Object extends Trait, Class extends Trait, both have to implement method - scala

I have the following setup:
trait A
{
def doSomething(): Unit;
}
object B extends A
{
override def doSomething(): Unit =
{
// Implementation
}
}
class B(creator: String) extends A
{
override def doSomething(): Unit =
{
B.doSomething() // Now this is just completely unnecessary, but the compiler of course insists upon implementing the method
}
}
Now you may wonder why I even do this, why I let the class extend the trait as well.
The problem is, that somewhere in the Program there is a Collection of A.
So somewhere:
private val aList: ListBuffer[A] = new ListBuffer[A]
and in there, I also have to put Bs (among other derivates, namely C and D)
So I can't just let the B-class not extend it.
As the implementation is the same for all instances, I want to use an Object.
But there is also a reason I really need this Object. Because there is a class:
abstract class Worker
{
def getAType(): A
def do(): Unit =
{
getAType().doSomething()
}
}
class WorkerA
{
def getAType(): A =
{
return B
}
}
Here the singleton/object of B gets returned. This is needed for the implementation of do() in the Worker.
To summarize:
The object B is needed because of the generic implementation in do() (Worker-Class) and also because doSomething() never changes.
The class B is needed because in the collection of the BaseType A there are different instances of B with different authors.
As both the object and the class have to implement the trait for above reasons I'm in kind of a dilemma here. I couldn't find a satisfying solution that looks neater.
So, my question is (It turns out as a non-native-speaker I should've clarified this more)
Is there any way to let a class extend a trait (or class) and say that any abstract-method implementation should be looked up in the object instead of the class, so that I must only implement "doSomething()" (from the trait) once (in the object)? As I said, the trait fulfills two different tasks here.
One being a BaseType so that the collection can get instances of the class. The other being a contract to ensure the doSomething()-method is there in every object.
So the Object B needs to extend the trait, because a trait is like a Java interface and every (!) Object B (or C, or D) needs to have that method. (So the only option I see -> define an interface/trait and make sure the method is there)
edit: In case anyone wonders. How I really solved the problem: I implemented two traits.
Now for one class (where I need it) I extend both and for the other I only extend one. So I actually never have to implement any method that is not absolutely necessary :)

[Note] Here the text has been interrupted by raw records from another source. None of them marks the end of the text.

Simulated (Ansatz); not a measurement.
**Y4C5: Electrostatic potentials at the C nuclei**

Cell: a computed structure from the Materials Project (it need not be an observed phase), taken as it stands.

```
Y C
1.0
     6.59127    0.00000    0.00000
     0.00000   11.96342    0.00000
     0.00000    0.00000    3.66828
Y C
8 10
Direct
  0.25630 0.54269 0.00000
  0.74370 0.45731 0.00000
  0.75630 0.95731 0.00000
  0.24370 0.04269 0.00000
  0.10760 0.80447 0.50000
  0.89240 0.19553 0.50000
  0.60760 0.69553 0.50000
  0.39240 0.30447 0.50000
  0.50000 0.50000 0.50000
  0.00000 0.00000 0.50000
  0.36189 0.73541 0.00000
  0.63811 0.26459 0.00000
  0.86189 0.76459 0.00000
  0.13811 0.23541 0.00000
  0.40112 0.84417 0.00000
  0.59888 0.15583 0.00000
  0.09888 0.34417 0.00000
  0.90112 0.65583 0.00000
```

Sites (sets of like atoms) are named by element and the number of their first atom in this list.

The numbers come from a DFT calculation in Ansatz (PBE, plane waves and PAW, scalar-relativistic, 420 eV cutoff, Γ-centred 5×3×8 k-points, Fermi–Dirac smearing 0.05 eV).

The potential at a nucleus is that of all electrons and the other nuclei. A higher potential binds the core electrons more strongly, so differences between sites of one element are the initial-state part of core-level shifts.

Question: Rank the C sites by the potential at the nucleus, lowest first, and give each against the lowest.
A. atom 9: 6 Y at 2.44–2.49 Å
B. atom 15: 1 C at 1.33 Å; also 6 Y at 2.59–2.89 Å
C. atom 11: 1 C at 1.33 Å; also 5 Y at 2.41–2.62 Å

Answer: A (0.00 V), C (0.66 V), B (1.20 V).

As I wrote in the comment section, it's really unclear to me what you're asking.
However, looking at your code examples, it seems to me that trait A isn't really required.
You can use the types that already come with the Scala SDK:
object B extends (()=>Unit) {
def apply() { /* implementation */ }
}
Or, as a variant:
object B {
val aType:()=>Unit = {() => /* implementation */ }
}
In the first case, you can access the singleton instance with B, in the second case with B.aType.
In the second case, no explicit declaration of the apply method is needed.
Pick what you like.
The essential message is: You don't need a trait if you just define one simple method.
That's what Scala functions are for.
The list type might look like this:
private val aList:ListBuffer[()=>Unit] = ???
(By the way: Why not declare it as Seq[()=>Unit]? Is it important to the caller that it is a ListBuffer and not some other kind of sequence?)
Your worker might then look like this:
abstract class Worker {
def aType:()=>Unit // no need for the `get` prefix here, or the empty parameter list
def do() {aType()}
}
Note that now the Worker type has become a class that offers a method that invokes a function.
So, there is really no need to have a Worker class.
You can just take the function (aType) directly and invoke it, just so.
If you always want to call the implementation in object B, well - just do that then.
There is no need to wrap the call in instances of other types.
Your example class B just forwards the call to the B object, which is really unnecessary.
There is no need to even create an instance of B.
It does have the private member variable creator, but since it's never used, it will never be accessed in any way.
So, I would recommend to completely remove the class B.
All you need is the type ()=>Unit, which is exactly what you need: A function that takes no parameters and returns nothing.
If you get tired of writing ()=>Unit all the time, you can define a type alias, for example inside the package object.
Here is my recommentation:
type SideEffect = ()=>Unit
Then you can use SideEffect as an alias for ()=>Unit.
That's all I can make of it.
It looks to me that this is probably not what you were looking for.
But maybe this will help you a little bit along the way.
If you want to have a more concrete answer, it would be nice if you would clarify the question.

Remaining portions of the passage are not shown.